Achieving first day multicore SoC software success -

Achieving first day multicore SoC software success


The past few years have seen a dramatic shift in how companies design and market their system-on-chip (SoC) offerings.  Designs that used to contain large amounts of homegrown or internal intellectual property (IP) are becoming increasingly reliant upon pre-built blocks from third-party suppliers.  It’s not uncommon for a new SoC design to contain 80-90% of its content from outside suppliers.

This shift is forcing companies to rethink how their products are differentiated from competitive offerings.  When the vast majority of the design is based upon components that can be used by anyone, how do you make your product stand out?

In response to this trend, companies are seeking differentiation in a few key areas, including architectural configuration, software features and time to market. 

Architectural configuration is the process of assembling the SoC IP from disparate sources in such a way that the configuration options and overall layout maximize the designer’s goals that can range from faster throughput to lower power consumption to overall cost optimization. 

Software features are probably the number one area of differentiation as the capabilities of the underlying hardware can only be exploited with properly written software at every level of abstraction. 

Time to market is self-explanatory, the faster a product comes to market the easier time it with typically have gaining critical market share.

As a result of this shift, the design process from architectural analysis through software debug and hardware verification needs to take account of this new reality.  Since there is a great deal that can be written about each of the three topics mentioned above, the remainder of this article will focus more on the second and third.  It will show how design teams are achieving differentiation using software features and accelerating time to market.

Software-Driven Differentiation

The challenge is to ensure that when the SoC prototype returns from the fab it will achieve first day software success and run immediately.  Otherwise, one of two problems is created.  

First, there may be errors in the silicon not detected previously which require a respin of the chip, creating additional delay and driving up cost.  Secondly, an extended software development and integration period is required, once again increasing cost and delaying time to market.

In order to develop and test the software in parallel with the SoC development, a model of the actual chip must be used because, by definition, the chip is not available yet.  If the RTL code of the chip is complete, then there are various approaches to model the chip using field programmable gate arrays (FPGAs) or hardware emulation. 

A better approach that can be used much earlier is to create a software model of the chip.  This model is known as a virtual platform.  Virtual platforms have existed for years but have not been as widely deployed as their benefits would seem to indicate due to the difficulties of creating models. 

An integrated model creation ecosystem avoids these pitfalls and makes virtual platforms a clear choice for modern electronic systems where the software and hardware can only be validated together.
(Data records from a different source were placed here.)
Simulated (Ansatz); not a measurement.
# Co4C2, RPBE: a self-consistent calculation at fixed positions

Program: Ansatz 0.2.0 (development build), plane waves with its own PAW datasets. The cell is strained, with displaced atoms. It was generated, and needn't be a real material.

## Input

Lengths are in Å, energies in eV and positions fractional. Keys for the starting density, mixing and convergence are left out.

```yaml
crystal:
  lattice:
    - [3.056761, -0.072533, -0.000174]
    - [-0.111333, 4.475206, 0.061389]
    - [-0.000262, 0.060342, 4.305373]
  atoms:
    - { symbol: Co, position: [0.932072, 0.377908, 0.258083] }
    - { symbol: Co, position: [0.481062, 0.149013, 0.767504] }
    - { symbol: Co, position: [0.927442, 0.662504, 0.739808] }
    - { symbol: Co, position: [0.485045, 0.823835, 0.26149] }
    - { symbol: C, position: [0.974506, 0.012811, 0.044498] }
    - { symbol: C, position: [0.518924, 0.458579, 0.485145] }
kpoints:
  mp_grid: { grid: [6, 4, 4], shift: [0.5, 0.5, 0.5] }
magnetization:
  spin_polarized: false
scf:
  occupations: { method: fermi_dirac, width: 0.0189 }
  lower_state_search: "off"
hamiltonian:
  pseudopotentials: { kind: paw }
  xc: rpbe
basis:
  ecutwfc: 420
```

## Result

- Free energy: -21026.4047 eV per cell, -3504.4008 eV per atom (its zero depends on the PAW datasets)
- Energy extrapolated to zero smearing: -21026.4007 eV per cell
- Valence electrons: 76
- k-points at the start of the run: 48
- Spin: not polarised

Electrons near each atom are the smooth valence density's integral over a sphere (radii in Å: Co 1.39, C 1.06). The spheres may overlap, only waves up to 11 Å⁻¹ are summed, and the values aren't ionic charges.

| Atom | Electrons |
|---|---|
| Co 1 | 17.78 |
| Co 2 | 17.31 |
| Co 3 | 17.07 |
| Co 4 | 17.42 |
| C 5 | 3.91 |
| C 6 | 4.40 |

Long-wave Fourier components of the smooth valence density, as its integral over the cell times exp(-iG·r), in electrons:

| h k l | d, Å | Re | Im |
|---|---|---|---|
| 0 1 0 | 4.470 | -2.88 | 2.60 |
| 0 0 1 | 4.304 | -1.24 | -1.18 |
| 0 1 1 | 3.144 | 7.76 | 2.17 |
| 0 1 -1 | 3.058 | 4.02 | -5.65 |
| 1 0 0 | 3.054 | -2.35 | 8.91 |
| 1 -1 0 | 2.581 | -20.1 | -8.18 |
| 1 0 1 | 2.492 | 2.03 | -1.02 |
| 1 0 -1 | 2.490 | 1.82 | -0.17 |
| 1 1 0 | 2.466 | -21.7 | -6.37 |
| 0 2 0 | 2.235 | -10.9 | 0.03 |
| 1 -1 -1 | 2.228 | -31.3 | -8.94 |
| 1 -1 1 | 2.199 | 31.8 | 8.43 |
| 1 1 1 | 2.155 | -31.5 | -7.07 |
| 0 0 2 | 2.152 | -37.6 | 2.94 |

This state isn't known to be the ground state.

An integrated model creation ecosystem has a few vital components:  a process for obtaining the accurate models required by the architecture and firmware teams; a method for tying in the high speed models in the system to enable the software team; an approach to tie these models together into a single platform to avoid redundant development efforts; and, finally, some capability –– preferably web-based –– to manage all of these internal and external models at various levels of abstraction. 

Virtual Platforms

A virtual platform (Figure 1 below ) is a software model of the hardware of a system with enough fidelity that it can run the software load of the system including, in particular, bringing up the operating system(s) being used.


Figure 1. Virtual platforms allow developers to operate in a unified design environment that allows seamless movement between the various stages of development: architectural analysis, firmware development and software development.

In a modern system-on-chip or electronic system, there really isn’t any way of verifying the hardware other than running the full software load.  Although each of the individual system components has, hopefully, been individually verified, the only true way to test the system is to execute all of the components together with the actual system software.  This is especially true for low-level software, such as device drivers and power management.  Software and hardware must be co-verified.

Historically, this has been a major problem because a virtual platform that is fast enough for software developers to do their job is not accurate enough to be useful for debugging the hardware and a cycle-accurate model that is has enough fidelity to be useful to hardware developers is too slow for software developers:  they need to be able to boot the operating system in seconds not hours or days.

Another recurring problem with virtual platform modeling has been the cost and delay of creating models.  Well-funded teams sometimes build two complete sets of models. 

One set of models would be accurate enough to be useful to hardware designers while still being fast enough to be able to run at least some of the software.  A second set of models would be fast enough to be used by the software team but of no use to hardware developers since the signals they need to do their job are simply not modeled.

Counting the RTL code as a third, there are now three complete and unrelated sets of models hitting different speed-accuracy tradeoffs.  Since it is time-consuming, tedious and sometimes impossible to validate all of these models against each other, this seemingly vital task is often ignored.  As a result, software developed on many virtual platforms is never validated on real hardware until the final silicon arrives in the lab, greatly endangering the possibility of first day software success.

Performance and accuracy

Let’s look at performance and accuracy, two interrelated issues.

There is an unavoidable tradeoff between performance and accuracy; design teams give up one to get the other.  But models fast enough for application software development need to be many orders of magnitude faster than RTL and there is no way to get that sort of speedup automatically.  

Just as a designer cannot get from a Spice model to an RTL model by simply removing unnecessary detail, he or she can’t get from an RTL model to a virtual platform behavioral model fast enough to execute application software by simply removing unnecessary detail.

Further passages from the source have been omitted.